The option of including weights can be used for any reason but it also enables the user to apply the strategy of IPF-lasso. In order to show this, we go back to optimization problem (2) with α = 1:
$$ \underset{\left(b,u\right)}{\min}\frac{1}{2n}{\left\Vert y- Xb- Zu\right\Vert}_2^2+\lambda \sum \limits_{j=1}^p{\omega}_j^F\left|{u}_j\right|. $$
For convenience, we assume the absence of any effects b and multiply the entire expression by 2n. Thus:
$$ \underset{u}{\min }{\left\Vert y- Zu\right\Vert}_2^2+2 n\lambda \sum \limits_{j=1}^p{\omega}_j^F\left|{u}_j\right|, $$
where a simplification can be obtained via \( {\lambda}_j=2 n\lambda {\omega}_j^F \):
$$ \underset{u}{\min }{\left\Vert y- Zu\right\Vert}_2^2+\sum \limits_{j=1}^p{\lambda}_j\left|{u}_j\right|. $$
As a last step we assume that the entries of u are obtained from M different sources, i.e., “modalities” – as called by the authors of [6]. Then, we let all λ’s which belong to the same modality m have the same value λ(m). Therefore, the last term in the above expression can be written as a sum over modalities:
$$ \sum \limits_{j=1}^p{\lambda}_j\left|{u}_j\right|=\sum \limits_{m=1}^M{\lambda}^{(m)}{\left\Vert {u}^{(m)}\right\Vert}_1. $$
And this immediately leads to the IPF-lasso. So in the seagull package, this particular lasso variant is implicitly included. The weights for features just need to be set accordingly, i.e., the same weight for features that belong to the same modality.

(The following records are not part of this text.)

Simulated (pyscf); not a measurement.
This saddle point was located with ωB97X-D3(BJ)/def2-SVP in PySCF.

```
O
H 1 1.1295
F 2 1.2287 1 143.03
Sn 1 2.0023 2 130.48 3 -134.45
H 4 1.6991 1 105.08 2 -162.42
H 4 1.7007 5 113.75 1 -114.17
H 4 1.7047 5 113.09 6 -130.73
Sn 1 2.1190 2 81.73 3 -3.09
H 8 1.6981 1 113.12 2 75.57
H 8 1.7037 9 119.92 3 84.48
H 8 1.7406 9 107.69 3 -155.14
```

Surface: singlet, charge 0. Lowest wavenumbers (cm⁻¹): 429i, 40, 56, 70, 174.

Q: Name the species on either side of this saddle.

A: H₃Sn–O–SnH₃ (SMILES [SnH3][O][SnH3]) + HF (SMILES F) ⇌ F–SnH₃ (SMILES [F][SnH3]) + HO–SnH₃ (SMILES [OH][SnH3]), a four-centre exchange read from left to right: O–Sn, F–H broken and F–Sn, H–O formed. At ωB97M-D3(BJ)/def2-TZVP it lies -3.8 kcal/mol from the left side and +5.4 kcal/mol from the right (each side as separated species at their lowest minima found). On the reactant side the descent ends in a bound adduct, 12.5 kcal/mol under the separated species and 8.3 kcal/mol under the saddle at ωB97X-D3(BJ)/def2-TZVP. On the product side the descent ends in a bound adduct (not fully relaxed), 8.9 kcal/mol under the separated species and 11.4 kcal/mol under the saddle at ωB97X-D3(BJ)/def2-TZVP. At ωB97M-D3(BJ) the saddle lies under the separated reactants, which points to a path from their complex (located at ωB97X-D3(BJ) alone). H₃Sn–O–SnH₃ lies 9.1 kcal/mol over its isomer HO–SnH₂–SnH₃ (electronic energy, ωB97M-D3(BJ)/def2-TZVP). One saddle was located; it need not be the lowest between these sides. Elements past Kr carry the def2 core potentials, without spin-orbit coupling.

The penalty parameter λ > 0 reflects the strength of the penalization. Our package provides the opportunity to calculate a maximal value for λ (i.e., λmax) and to perform a grid search by gradually decreasing this value down to a minimal value (i.e., λmin). This minimum value is determined as a user-specified proportion ξ of λmax, i.e., λmin = ξλmax. The sequence of penalty parameters is then calculated on a logarithmic scale. To efficiently accelerate the corresponding grid search, we implemented warm starts. Thus, the solution of b and u for the current value of λ is used as starting point for the subsequent value of λ. Eventually, seagull provides a sequence of penalty parameters and calculates the corresponding path of solutions.
The optimization problem is solved via proximal gradient descent (PGD; e.g., [8]). PGD is an extension of gradient descent for optimization problems which contain non-smooth parts, i.e., problems where the gradient is not available for the entire objective function. More details about this algorithm are presented in Additional file 4. As PGD is an iterative algorithm, a proper step size between consecutive iterations is crucial for convergence. This step size is determined with backtracking line search.
In the best case, an iterative algorithm such as PGD converges to the solution of the optimization problem. But typically, in the neighborhood of the solution the gain from one iteration to the next iteration decreases. Thus, a stopping criterion is implemented. Such a criterion is often based on a measurement of gain itself. In seagull, we implemented a stopping criterion which measures the gain from iteration k − 1 to k and scales it with the estimates at iteration k:
$$ \frac{{\left\Vert {\left(\hat{\begin{array}{c}b\\ {}u\end{array}}\right)}^{\left[k\right]}-{\left(\hat{\begin{array}{c}b\\ {}u\end{array}}\right)}^{\left[k-1\right]}\right\Vert}_{\infty }}{{\left\Vert {\left(\hat{\begin{array}{c}b\\ {}u\end{array}}\right)}^{\left[k\right]}\right\Vert}_2}\le {\varepsilon}_{rel}. $$
We refer to εrel as the relative accuracy, due to its definition as a ratio.
All implemented algorithms are based on the R package Rcpp 1.0.3 [9].